Eight hours of day-time performance information


Analysis of the performance logs uncovered problems with the performance of the database drive, the log drive, and the CPU. The following sections indicate which performance counters were used to determine each problem.

The Exchange Server is connected to a Storage Area Network that cannot handle the I/O load. As shown in Figure 10, the write latencies on the database drive (as indicated by the PhysicalDisk\Average Disk sec/Write counter) average 62 ms, with frequent spikes above 80 ms and some above 100 ms.

Performance log of the database drive


By adding another array and controller, and then splitting the storage groups into separate arrays, the performance of the database drive improved.

As shown in the following figure, a slow transaction log drive is causing the Database\Log Record Stalls/sec counter to average 114 stalls/second, with constant spikes above 150 stalls/second. In addition, there are frequent log threads waiting as indicated by the Database\Log Record Stalls/sec counter, with spikes above 20.

Performance log of the transaction log drive


The controller responsible for the transaction logs was experiencing problems. The controller has the write-back cache disabled. The stalls subsided after replacing the old controller with a new controller that had a properly functioning write-back cache.

As shown in the following figure, this server is experiencing high CPU usage (with the Processor\% Processor Time counter averaging 97%) and large processor queues (as indicated by the System\Processor Queue Length counter).

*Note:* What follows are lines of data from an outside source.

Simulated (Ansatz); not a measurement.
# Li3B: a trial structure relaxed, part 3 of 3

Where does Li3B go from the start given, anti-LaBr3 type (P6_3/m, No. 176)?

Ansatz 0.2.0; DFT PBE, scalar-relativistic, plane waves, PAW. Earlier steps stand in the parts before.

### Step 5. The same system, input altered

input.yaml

Performance log of CPU usage


The slowness on the database and transaction logs aggravated the CPU utilization, causing more context switches than necessary (an average of 50,000 on this performance log) and consequently over utilizing the CPU. By resolving the database issues in Problem 1 and the transaction logs issues in Problem 2, the CPU utilization problem shown in the figure in this problem is resolved as well.